Holy week seems to have snuck up on me. I can’t believe it’s already Good Friday. It felt like it was just a couple weeks ago that it was Christmas!
My first year out of college has meant a lot of big life changes and getting used to a new routine (or trying to find a routine) for my daily life.
Do the years just keep getting faster?
I’ve been doing a lot of traveling the past month or so. With a boyfriend in Washington, D.C., a very good college friend in Kansas City and my parents and some old high school friends in Wisconsin, there haven’t been many weekends at my home in Des Moines. I LOVE traveling, but I also miss some of the routine that goes along with investing myself in a community, the people in that community and a church.

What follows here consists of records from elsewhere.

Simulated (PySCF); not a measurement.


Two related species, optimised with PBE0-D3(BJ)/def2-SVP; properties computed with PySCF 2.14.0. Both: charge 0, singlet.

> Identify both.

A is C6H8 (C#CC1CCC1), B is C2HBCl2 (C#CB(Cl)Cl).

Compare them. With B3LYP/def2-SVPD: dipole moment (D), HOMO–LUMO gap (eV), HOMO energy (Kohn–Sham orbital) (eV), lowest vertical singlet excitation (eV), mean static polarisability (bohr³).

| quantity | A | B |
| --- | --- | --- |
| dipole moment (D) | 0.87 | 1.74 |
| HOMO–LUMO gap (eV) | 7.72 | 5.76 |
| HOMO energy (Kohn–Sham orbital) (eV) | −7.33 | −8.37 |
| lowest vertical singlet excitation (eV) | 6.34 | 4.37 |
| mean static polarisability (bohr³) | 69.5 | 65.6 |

Because of the travel, I really haven’t been able to invest myself into a Sunday routine at Gateway Church, my post-college church home. I do listen to the sermons online when I can, and love attending my weekly small group with dear friends and other Christians I’ve met as part of this group. I read a daily devotional, find quiet time alone with God on an almost daily basis, and just finished a terrific book about the life and death of Ed Thomas called “The Sacred Acre: The Ed Thomas Story.” (I HIGHLY recommend it. Such an inspirational book about a man and a family with the strongest faith in God and community, even with the awful murder of this beloved high school football coach and teacher.) I don’t see all of this on some sort of spiritual checklist, but I do evaluate this as my way of wanting to grow deeper in my relationship with my creator. As much as I try, there are times where I still feel distant from God.
Could I do more on my end of this relationship? Yes, a lot more. Could I completely reconstruct my life so that I only surround myself with strong believers with solid relationships with Christ so that I, too can grow to that? Yes, but I know God has put me where I am today with the people in my life for a purpose. Could I find a church in every location I travel? I could, but I don’t think that’s the problem.
Sometimes we hit a spiritual wall where God seems far away and we just can’t reach him.
ENTER: Good Friday.
Today, I reflect on this, because the day Jesus died, was the day that these “walls” between God and his children were knocked down for good. A new promise was made, and the people mourned and waited to see if the prophets of the Old Testament were right: Would he rise again?
Today, I sit in beautiful Florida with my parents and reflect on how fortunate I am to have a family that has always loved and cared for me, and how fortunate I am to be able to take this vacation to a mini-paradise. Most importantly, I reflect on how fortunate I am that God sent down his son to die for me, give me grace, and help me, even in my times of distance and sin, be eternally connected to my heavenly Father.
Before Jesus was crucified, there was no grace. There was no direct access to God for forgiveness of sin. No direct relationship with the creator. The only way to have access to God was in the Temple, behind a large curtain where only the high priests were allowed. I REALLY wouldn’t have been allowed access to God, especially since I am also a woman.
When Jesus took his last breath after horrific torture and an agonizing death, something remarkable happened. Something I didn’t really realize the significance of until a Good Friday message at Lutheran Church of Hope my first Easter season there in college.
The curtain was torn. I’d heard that part of the story before, but mostly just thought God was angry at the high priests and the people who did this to his son. That wasn’t it at all. God was in fact fulfilling the promise he had made - opening up the gates, tearing down the walls, giving ALL of us direct access to him. Rich, poor. Men, women. The elderly, the youth. God no longer resided behind a curtain. He tore down the wall.
So, today is a reminder of that promise. I may feel distant from God. I may feel as though I need and want to do more to grow in my relationship with my creator, but I have hope that this will happen. God made sure that this was possible. The curtain was torn for me. That statement is more powerful the more I reflect on it. I can live a life of freedom and grace, as well as a life where I don’t need to but WANT to be Christ-like and love my fellow humans like Christ would love them. I am full of a devine, holy spirit. I am a child of God.
All of this is possible because of what happened on Good Friday those thousands of years ago. The turmoil, pain and mourning that took place so that the curtain could be torn and three days later, the entire prophecy would be filled.
That is the first step in breaking down my spiritual wall. Remembering that God did it for me, and I just need to continually seek him, because he is right there on the other side calling out to me. It’s my job to learn to listen. I won’t say Happy Good Friday. I will say, reflect today. Remember the sacrifice and the meaning behind it. Without this day, there could be no Easter.